I have an encoder, which outputs a tensor with shape
(bn, c * k, 32, 32). I now want produce k means with shape
(bn, k, 1, 2). So the means are 2-dim coordinates. To do so, I want to use k FC Layers, while for each mean k_i I only want to use c channels.
So my idea is, that I reshape the encoder output
out to a 5d tensor with shape
(bn, k, c, 32, 32). Then I can use the flattened
out[:, 0] …
out[:, k] as input for the k linear layers.
The trivial solution would be to define the linear layers manually:
self.fc0 = nn.Linear(c * 32 * 32, 2) ... self.fck = nn.Linear(c * 32 * 32, 2)
Then I could define the forward pass for each mean as follows:
mean_0 = self.fc0(out[:, 0].reshape(bn, -1)) ... mean_k = self.fck(out[:, k].reshape(bn, -1))
Is there a more efficient way to do that?
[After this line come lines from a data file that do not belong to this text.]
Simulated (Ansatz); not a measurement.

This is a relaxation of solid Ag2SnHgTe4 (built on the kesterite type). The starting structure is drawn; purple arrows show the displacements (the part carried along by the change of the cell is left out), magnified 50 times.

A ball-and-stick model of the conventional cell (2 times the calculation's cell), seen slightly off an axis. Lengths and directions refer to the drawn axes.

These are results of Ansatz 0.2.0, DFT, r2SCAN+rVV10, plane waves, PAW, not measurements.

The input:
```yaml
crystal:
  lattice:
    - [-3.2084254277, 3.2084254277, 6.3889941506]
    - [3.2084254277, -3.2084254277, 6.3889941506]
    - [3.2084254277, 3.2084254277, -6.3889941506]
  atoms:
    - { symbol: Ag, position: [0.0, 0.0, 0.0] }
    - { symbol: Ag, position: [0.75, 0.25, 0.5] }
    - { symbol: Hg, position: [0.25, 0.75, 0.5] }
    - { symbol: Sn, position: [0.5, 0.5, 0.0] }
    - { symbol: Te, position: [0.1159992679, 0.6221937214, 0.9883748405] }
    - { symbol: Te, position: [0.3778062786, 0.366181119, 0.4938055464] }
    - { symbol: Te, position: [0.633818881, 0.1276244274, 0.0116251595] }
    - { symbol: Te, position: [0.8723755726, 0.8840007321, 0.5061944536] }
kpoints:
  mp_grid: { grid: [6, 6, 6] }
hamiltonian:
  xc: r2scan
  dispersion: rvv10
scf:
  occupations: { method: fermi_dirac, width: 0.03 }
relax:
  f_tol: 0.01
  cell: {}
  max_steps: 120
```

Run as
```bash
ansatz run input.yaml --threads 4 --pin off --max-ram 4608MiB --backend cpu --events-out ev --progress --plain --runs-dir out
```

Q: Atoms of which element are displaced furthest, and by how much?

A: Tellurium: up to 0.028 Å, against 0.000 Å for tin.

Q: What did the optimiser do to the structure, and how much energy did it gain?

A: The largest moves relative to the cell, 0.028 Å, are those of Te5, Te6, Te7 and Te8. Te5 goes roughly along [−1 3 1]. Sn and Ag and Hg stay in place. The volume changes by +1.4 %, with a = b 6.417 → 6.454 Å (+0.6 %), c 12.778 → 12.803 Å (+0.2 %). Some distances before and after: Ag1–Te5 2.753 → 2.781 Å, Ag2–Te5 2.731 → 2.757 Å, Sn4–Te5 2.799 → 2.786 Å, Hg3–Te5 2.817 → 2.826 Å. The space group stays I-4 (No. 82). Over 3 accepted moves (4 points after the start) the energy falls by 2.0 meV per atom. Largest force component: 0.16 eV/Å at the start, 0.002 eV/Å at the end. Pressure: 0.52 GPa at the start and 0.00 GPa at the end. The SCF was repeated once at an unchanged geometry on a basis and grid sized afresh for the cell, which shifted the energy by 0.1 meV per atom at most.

Edit: To give a little more information about the background: I want to find the keypoints/landmarks of the input image. The idea is, that I assign each keypoint k a number of feature maps c. That’s, why the output of the encoder has the shape
(bn, k, c, 32, 32) . Now I want those c feature maps to predict its keypoint, which is a 2-dim coordinate. Essentially, I want a separate fc layer for each keypoint.